The Elf and the Inferno
I was, as usual these evenings, washing dishes. The sponge ran its pleasing rounds across the dark face of the pan, leaving in the glistening onyx surface momentary Pollocks and Miros. And then, as always, Dante appeared to me. This time, he came in the form of Santa Claus, who, as my children watched Elf, reminded the titular Buddy that some people, in this case Buddy’s father, Walter, “just lose sight of what’s important in life.” At those words, I was there again, “nel mezzo del cammin,” in the wood so savage and harsh and strange that to dwell in the memory of it renews the fear.
Walter Hobbs is, of course, like practically all men at one time or another in middle age, and certainly like all those who inhabit the film reels of Hollywood, a Dantean figure. He is a storyteller, albeit the usurious one we first meet as he repossesses a set of books from a habited sister, replete with Mother Teresian wrinkles, who has fallen behind on her payments. He has badly lost his way, and Buddy the Elf, like Vergil, descends from the Limbo of Santa’s North Pole to lead his father back to the straight way.

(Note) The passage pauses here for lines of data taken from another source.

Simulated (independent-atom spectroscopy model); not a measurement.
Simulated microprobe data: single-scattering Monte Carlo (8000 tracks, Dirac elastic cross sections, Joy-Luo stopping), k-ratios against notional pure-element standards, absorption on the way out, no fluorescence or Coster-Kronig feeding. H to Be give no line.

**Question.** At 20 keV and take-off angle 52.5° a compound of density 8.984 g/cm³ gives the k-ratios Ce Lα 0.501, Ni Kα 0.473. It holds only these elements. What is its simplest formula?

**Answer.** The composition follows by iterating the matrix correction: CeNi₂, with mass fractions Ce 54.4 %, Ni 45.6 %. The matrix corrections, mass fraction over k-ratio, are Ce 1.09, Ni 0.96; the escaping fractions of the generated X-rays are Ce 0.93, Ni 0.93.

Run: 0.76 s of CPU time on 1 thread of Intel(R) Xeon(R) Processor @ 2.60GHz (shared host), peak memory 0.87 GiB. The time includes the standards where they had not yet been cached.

As we know, though, Walter’s descent into the infernal throes of middle age prompts swift rejection of his hitherto unknown son. This man is, however Dantesque, no Dante, primed by adulation and long study to follow in the footsteps of his Roman master. The Walter Hobbs who strummed a cool guitar beside a river as the lovely Susan of his youth gazed rapturously on can but little descry himself in the cracked and tarnished mirror of his present self. Nor can he bear to think that the smiling, elf-suited, high-bouncing manboy before him could possibly have issued from his staid and decorous loins. The storybook worlds of youth have long fled, banished, from the mammon-publishing heart of Hobbs.
In a crucial inversion, then, the task of the journey is transferred from father to son, so that it is in watching his rejected child journey through the self-imposed hell of his own life that Walter finally experiences conversion. Thus it is Buddy who passes through the wood, where he meets not a lion, a wolf, and a leopard, but a hug-resistant raccoon. It is Buddy who cowers through the Lincoln Tunnel, filled with its stenches and its shrieking horns. In the gum-stuck rails of the subway entrances and the lingerie racks of Gimbels and the ruthless band of snowball-hurling youth, in the Empire State Building mail room and the jiu jitsu-inflicted punishment of the board room and the cold, lonely walk of a father’s rejection, Buddy meets gluttony and lust and anger, sloth and wrath and despair.
And so Buddy wanders once more into the wood, into the gloom of Central Park, where a sign has come to him. It is the sign of Santa, Father Christmas, who, descending in mechanical breakdown into the midst of the darkness, will restore Buddy to himself. Now Walter, too, primed at last by a sense of his own guilt and incited by the witness of his second son, enters the wood. He dons the coat and hat of Santa Claus, making himself momentarily ridiculous in his kenotic conversion, and seeks to lead away the pursuant band of Central Park Rangers on their hellish steeds. And, at the last, he lifts his voice with his wife and younger son in song, joining the Christmas chorus that sends Santa’s sleigh aloft again, into flight against the Manhattan skyline and, farther off, the stars moved by divine love.
Walter learns to tell stories again, beginning, under the aegis of his newly founded imprint, with the story of his son. He learns to sing again, playing a velvety piano as he daughter-in-law sings sinuously along. His first son, born to Susan Wells so long ago, becomes for him a restorative spring. At last he can be prodigal.
Specious as these parallels, facetious as these musings, they are to me glad tidings as the dishes mount again in the sink and the dust settles again atop my Comedies and the cooking and the bathing and the bedtime-story-telling come round and round again to hand. The round of the day becomes, according to the spirit of the pilgrim, either a descent into bedlam or a steady climb up the purgative slopes from which, made ready at last for sidereal flight, we spring as surely to the heavens as streams glide to the sea. And Buddy the Elf, in his yellow tights and his green cap, can be to us the Fool, recalling us to the Folly that runs through the cross to salvation.